Humble beginnings
This was a very ordinary day, ordinary meeting, when one of my colleagues came up with a proposition of writing tests using Specflow. If I remember correctly, he watched a presentation from NDC and the idea appealed to him for some reason. We decided to give it a try and write tests for one of the old modules in our system.
We’ve already had some existing tests in this module, but we wanted to increase the coverage. Since we didn’t start from scratch, Konrad managed to get the first tests running pretty quickly. Few days later he was showing us how to get started. Some time later we decided that we could use our slack time for writing Specflow tests.

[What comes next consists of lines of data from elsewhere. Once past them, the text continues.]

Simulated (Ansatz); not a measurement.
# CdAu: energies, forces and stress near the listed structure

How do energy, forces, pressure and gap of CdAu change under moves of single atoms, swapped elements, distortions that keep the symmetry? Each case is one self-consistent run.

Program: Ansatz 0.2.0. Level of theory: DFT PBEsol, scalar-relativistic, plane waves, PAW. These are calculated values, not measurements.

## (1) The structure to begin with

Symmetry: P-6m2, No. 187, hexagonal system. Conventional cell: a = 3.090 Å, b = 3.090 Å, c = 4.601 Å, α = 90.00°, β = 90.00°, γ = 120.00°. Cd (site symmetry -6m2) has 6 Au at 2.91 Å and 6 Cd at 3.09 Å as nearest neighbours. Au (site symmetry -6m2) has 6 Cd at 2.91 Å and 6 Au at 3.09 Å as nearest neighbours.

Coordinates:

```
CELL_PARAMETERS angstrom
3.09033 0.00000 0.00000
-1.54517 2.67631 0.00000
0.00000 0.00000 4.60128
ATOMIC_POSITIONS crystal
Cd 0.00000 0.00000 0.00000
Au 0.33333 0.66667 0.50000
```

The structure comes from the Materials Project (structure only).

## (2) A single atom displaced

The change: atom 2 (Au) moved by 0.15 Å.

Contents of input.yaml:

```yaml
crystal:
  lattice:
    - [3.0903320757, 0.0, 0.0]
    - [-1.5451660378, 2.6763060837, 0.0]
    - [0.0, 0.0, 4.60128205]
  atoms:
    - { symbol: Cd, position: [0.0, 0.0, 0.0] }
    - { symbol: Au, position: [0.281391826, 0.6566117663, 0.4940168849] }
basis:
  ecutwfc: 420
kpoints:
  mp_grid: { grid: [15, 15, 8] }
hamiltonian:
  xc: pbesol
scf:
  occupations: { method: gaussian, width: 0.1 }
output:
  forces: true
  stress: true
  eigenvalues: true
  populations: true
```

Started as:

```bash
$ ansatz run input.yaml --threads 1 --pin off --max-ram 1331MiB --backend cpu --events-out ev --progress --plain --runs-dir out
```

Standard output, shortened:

A few months later I was thinking about making a presentation at a local .NET user group. I mentioned it to my team-lead in our one-on-one meeting. He suggested that I could investigate the concept of Specification By Example a bit deeper and share our practical experiences. I read a few books, I made a presentation, then another, the idea stayed with me since then for good and I still keep learning about it.
What’s the big deal?
Soon enough we started noticing benefits. The separation of abstraction levels (pseudo-natural language vs code) influenced the way we were thinking about the problems under test. We started discovering more and more inconsistencies. We documented them and discussed with client. We asked more questions than ever. After a while we questioned everything, just on principle.
Then we applied the concept to other areas, where we didn’t introduce Specflow and didn’t even want to. When requirements were unclear, we used examples and tables, we used natural language to provide specific scenarios, making sure that we and our business experts were on the same page. The side effect of this was that we started focusing more on the “why” part, on the big picture of the problem. We learned that some of our assumptions are incorrect, that we automatically add constraints that our experts didn’t came up with (e.g. they were ok with some kinds of temporal data incosistency, which seemed crazy for us), that sometimes we use the same words to describe different concepts (apparently “future date” sometimes might be equal to “last week”).
The scenarios provide a very neat framework for communication with business users. Our experts were in fact quite “techy”, which made things more difficult. Sometimes they used technical concepts in a different way than we. Sometimes they had “how” ready, before we even knew “what” we are supposed to do. Scenarios were a good entry point for getting conversations started. And those conversations were different from those we had before. They naturally kept us communicating on higher abstraction levels, talking about business, not ints and database indices. Thinking about the minimum set of key examples helped us spot potential issues even before we started implementation. We caught a few incosistencies in business rules without writing a single line of code.
We got it all wrong! Yet… it worked
I find it ironic, that when I started digging deeper I learned that we got it all wrong, we made all the possible mistakes, started from the completely false assumptions… and yet, it brought us a lot of value. How was that possible?
First of all, we had the “idea” champion. Konrad wored very hard to make it work, he started the whole process, provided some initial examples and occasional tweaks later, he tutored other people on the team how to use it. I think that if that idea “was given” to us from the manager or some external team, we would not care that much. But it was ours. Konrad wanted it to succeed and we wanted him to succeed in his efforts. So we tried hard to make it work.
Then, the tool itself was interesting. It was something new, something different, so a few of us were actually happy to spend our slack time writing more tests (by “us” I mean developers!). That meant that more tests were written, then would be if we used, say, NUnit for the same thing.
Our Specflow scenarios were far from ideal. We tested on the lower abstraction level than we should. We used too many examples. We didn’t share our scenarios with clients (sometimes we copied them to email, but they didn’t know it’s anything more than plain text). Tests organization probably could be better.
So we might say that even if we didn’t fail from the technical point of view, from the point of proper tool usage, we didn’t have much success with it either. But that wasn’t that important. We still could get the benefits the tool brings. I think that in the end we could just throw away all the tests and never use Specflow again, that wouldn’t matter that much. Even then we’d get some value from getting familiar with the tool.
To me the main benefit was that we learned to work differently in the process, now we don’t need tools and frameworks anymore to get the conversations started. I really experienced that I, as a developer, am also responsible for requirements and understanding the busines side of things. That I can (and should!) ask questions, clarify, propose alternatives and warn about difficulties as early as possible.
Of course, we could use a different tool or not use any tool at all. Also, there are other benefits to BDD or Specifications (I’ll write more about it in a separate post). But I think it’s pretty cool that we didn’t have to fight for budget, attend any formal trainings or look for communication experts, to learn all those things. If it worked for us, I guess it can also work that way for other teams.